Last-gasp negotiations to save Italy’s flag carrier Alitalia resulted in a draft deal signed yesterday by four out of nine unions, but the move sparked attacks from pilots and cabin crews.
Delegates of the four national union confederations representing Alitalia staff signed the deal with CAI, a consortium prepared to invest in a new revamped Italian airline, it was announced early yesterday.
While the move allows Italian Prime Minister Silvio Berlusconi to save face after his promise to produce an Italian rescue package, it does not yet remove the possibility of bankruptcy.
PHOTO: AFP
However, the agreement did not include new contracts, one of the sticking points in the negotiations, and was immediately denounced by the five unions that did not take part: SDL, ANPAC, UP, ANPAV and Avia.
“Any document that is produced without the direct participation of unions that represent all workers is considered useless and a provocation,” the five unions said in a statement.
But Italian Employment Minister Maurizio Sacconi said it was “a solid base upon which to build a future for [our] national carrier.”
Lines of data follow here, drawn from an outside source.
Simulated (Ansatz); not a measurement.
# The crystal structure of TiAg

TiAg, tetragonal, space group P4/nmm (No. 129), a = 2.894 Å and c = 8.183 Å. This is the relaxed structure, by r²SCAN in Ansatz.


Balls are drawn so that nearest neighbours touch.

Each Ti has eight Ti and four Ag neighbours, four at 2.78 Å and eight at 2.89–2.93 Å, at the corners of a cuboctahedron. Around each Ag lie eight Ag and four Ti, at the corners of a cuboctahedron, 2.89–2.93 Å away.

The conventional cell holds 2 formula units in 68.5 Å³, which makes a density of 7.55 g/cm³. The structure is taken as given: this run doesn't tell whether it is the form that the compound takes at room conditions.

Raffaele Bonanni, the leader of the CISL labor confederation that backed the plan, also defended the agreement.
“We’ve done a good job,” he said in an interview published yesterday in Corriere della Sera.
“At the end the layoffs will total 3,200,” he said.
The figure was in line with what Sacconi had suggested earlier this month, and lower than the 5,000 to 7,000 layoffs that had previously been expected.
Bonanni said the agreement over the industrial plan is the “basis for everything else.”
Under the accord, the number of personnel employed by the new Alitalia will be 12,500 including 1,500 pilots, 3,300 cabin staff and 7,650 technicians, workers and managerial staff, ANSA news agency said.
CAI had previously offered to employ only 11,500 people, ANSA quoted the unions as saying.
The fate of around 1,000 call-center staff in particular remained unclear.
Last-ditch talks to save Alitalia had got under way on Sunday, with prospective buyers, unions and the government struggling to agree on how to salvage the country’s flag carrier.
The meeting wound up early yesterday with approval of the draft deal laying out the industrial plan of the new company but avoiding the thorny problem of a single contract for all staff proposed by CAI.
That was to be addressed at a fresh meeting with unions later yesterday.
Under the latest rescue plan, the Italian consortium, which has put a 1 billion euro (US$1.4 billion) offer for the airline on the table, would ensure passenger flights keep running.
Alitalia would also merge with Air One, Italy’s second-largest airline, and its 1.2 billion euro debt would be absorbed by a second company, which would then be liquidated.
Earlier meetings this weekend yielded small advances, according to daily La Repubblica, which reported that potential buyers increased their salary package for Alitalia employees by 100 million euros.
Berlusconi, who has personally intervened in the talks, said on Saturday that Alitalia’s closure would be a “disaster for the entire country.”
The company has been living on state-funded life support, with Italian investors and unions having failed to agree on the salary, vacation and contract demands outlined in the current takeover package.
Massimo Notaro, the head of one of Italy’s two main pilot unions, UP, said on Sunday that a CAI forecast that 1,000 pilots might lose their jobs was “completely unacceptable.”
A proposed takeover of Alitalia by Air France-KLM fell apart in April when the French-based carrier walked away from talks after unions rejected terms.
The Italian government owns 49.9 percent of Alitalia.